Kidnapping for Extortion or Ransom
Section 209(a) of the California Penal Code makes it a crime to seize, confine, conceal, or hold a person for ransom or reward, or to commit extortion to obtain money or other valuable property from another. Asportation or movement of the victim is not required, and a good faith belief in right to ransom money is no defense to kidnapping for ransom.1 Section 209(a) describes four types of aggravated kidnapping: (a) for ransom; (b) for reward; (c) to commit extortion; and (d) to exact from another money or a valuable thing. The crime of extortion does not require that the fruits of the extortion be obtained from a third party.
Extortion is obtaining property from another, with his consent, or obtaining an official act of a public officer, through the use or fear, or under color of official right.
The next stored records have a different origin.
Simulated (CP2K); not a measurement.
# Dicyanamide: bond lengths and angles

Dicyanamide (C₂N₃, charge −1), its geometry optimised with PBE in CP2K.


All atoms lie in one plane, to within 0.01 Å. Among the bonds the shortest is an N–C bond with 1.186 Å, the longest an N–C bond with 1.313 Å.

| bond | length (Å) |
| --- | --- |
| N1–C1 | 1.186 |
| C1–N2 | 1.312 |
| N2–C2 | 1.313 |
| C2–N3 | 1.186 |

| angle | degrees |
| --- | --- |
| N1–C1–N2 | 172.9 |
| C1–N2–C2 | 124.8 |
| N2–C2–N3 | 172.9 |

Kidnapping by extortion is committed when a person is forced to pay money for the return of their property. The crime does not require that the person extorted be someone other than the kidnapped victim.2
It is unnecessary to prove that the kidnaper intended to commit extortion at the time of the original abduction or taking of the person kidnapped. That extortion became a purpose of the abduction at some point is enough, and during the kidnapping the perpetrator, holds or detains his victim by fear or threats of force.
To commit extortion, there is no illegal taking necessary, extortion is obtaining property or something from another with that person's consent, through threats of force or fear.3
The victim's lack of consent is an element of kidnapping for ransom, as is the lack of the defendant's reasonable belief in consent. 4
Unlike kidnapping for robbery, kidnapping for extortion or ransom does not require forced movement or asportation of the victim. 5
A good faith belief by a person they may ransom money is no defense to kidnapping for ransom.6 However, consent or a reasonable belief that a person consented to give the ransom money to the accused is a defense.
The sentence for committing the crime is life in prison with the possibility of parole.7
The statute provides for increased punishment for death or bodily harm, or intentional confinement that exposes the victim “to a substantial likelihood of death.”8 Here, the punishment becomes imprisonment for life without the possibility of parole. 9
The bodily harm needs not be intentional, nor is it required that the harm be caused by a separate criminal intent where the harm is incidental to the kidnapping.10
If probation is granted, the court must require a 12-month county jail term as a condition of probation, unless the court finds under the interests of justice, it is unnecessary.11
2 People v. Superior Court (Deardorf) (1986) 183 C.A.3d 509, 513, 228 C.R. 137; People v. Ibrahim (1993) 19 C.A.4th 1692, 1696, 24 C.R.2d 269; People v. Kozlowski (2002) 96 C.A.4th 853, 870, 117 C.R.2d 504.